- Showcase the computer science skills and knowledge that I have acquired with this degree.
- Design a project that solves a business problem, and define parameters/measures of success.
- Use machine learning to solve the business problem.
- Create meaningful data visualizations that enrich the presentation of this project.
- Design a user-friendly interface with interactive queries to use the product.
- The machine learning model(s) must be properly designed, trained, and applied. The program must include a means to measure accuracy.
- The project must show the ability to support featurizing, parsing, cleaning, and wrangling datasets.
- Industry standard practices for data security must be followed.
- I designed an ebook recommendation system for a fictitious company.
- The business problem was to design software that could provide accurate and relevant ebook recommendations to the users of an online ebook marketplace.
- The dataset was collected from Kaggle. It contains anonymized user demographic information, so no further action was required to make the dataset more secure.
- Data ETL was performed. Pandas dataframes were used to load the data in from CSV files.
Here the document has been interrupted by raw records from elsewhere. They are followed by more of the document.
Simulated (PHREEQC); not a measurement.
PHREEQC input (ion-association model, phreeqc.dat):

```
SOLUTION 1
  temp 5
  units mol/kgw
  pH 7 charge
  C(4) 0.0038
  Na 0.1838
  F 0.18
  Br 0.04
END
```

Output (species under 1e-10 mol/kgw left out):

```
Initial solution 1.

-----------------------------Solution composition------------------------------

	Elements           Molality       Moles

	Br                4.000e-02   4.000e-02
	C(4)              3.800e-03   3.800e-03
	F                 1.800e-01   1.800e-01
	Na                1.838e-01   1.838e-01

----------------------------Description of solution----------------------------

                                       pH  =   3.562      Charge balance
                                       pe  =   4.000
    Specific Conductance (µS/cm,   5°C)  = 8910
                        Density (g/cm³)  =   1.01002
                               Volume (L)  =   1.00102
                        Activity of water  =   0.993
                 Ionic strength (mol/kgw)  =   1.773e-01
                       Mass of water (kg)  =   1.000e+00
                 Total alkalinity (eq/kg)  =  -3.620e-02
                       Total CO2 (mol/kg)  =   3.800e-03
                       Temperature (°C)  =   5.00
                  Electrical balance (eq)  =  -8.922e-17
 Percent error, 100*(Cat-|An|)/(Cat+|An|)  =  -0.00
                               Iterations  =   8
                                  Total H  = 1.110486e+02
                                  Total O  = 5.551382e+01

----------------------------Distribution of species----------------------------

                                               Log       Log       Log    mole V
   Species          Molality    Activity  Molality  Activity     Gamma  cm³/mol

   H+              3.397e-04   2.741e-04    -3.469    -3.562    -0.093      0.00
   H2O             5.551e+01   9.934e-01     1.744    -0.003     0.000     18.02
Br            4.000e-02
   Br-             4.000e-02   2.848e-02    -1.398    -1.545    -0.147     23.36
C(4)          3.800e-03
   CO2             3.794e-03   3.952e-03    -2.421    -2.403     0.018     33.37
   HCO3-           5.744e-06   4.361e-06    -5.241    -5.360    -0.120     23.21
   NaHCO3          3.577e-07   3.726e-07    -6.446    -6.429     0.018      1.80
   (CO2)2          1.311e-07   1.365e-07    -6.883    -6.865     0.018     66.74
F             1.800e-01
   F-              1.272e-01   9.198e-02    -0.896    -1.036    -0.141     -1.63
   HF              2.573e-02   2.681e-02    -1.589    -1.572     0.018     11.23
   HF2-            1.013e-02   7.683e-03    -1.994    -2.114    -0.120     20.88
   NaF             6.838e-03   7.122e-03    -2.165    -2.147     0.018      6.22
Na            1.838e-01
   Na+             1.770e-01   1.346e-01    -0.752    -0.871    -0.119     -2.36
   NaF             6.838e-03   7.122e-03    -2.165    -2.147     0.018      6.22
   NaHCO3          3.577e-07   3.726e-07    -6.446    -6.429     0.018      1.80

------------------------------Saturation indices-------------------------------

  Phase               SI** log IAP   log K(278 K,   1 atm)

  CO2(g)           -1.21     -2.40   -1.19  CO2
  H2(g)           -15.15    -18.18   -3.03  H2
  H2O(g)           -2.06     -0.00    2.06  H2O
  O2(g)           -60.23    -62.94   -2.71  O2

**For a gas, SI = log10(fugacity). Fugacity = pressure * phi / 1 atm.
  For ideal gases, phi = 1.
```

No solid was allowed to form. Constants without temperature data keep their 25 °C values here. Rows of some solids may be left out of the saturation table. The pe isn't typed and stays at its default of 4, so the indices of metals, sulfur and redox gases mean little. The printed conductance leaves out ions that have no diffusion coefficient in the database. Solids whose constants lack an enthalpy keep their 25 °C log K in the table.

- I employed various data-cleaning methods. Certain data entries and features were excluded based on the criteria that I set.
- Entries that excluded key user demographic information were omitted from the cleaned dataset.
- Features of the dataset that provided no value were omitted. Examples include book ISBN, URL links to pictures of the books, etc.
- I used two machine learning models.
- Matrix Factorization was used for the collaborative filtering of the cleaned data.
- K-means clustering was used to cluster similar books into groups based on the latent relationships found with Matrix Factorization. Recommendations for a user were generated from these groups.
- 3 key visualizations were used:
- A bar graph showing the distribution of book ratings before and after the dataset is sampled.
- A heat map to show the results of training the matrix factorization model.
- A cluster graph to show the groups created by the K-means clustering model.
- The GUI was created with a jupyter notebook widget. A user simply has to select a book, and then related suggestions are generated for other books to read.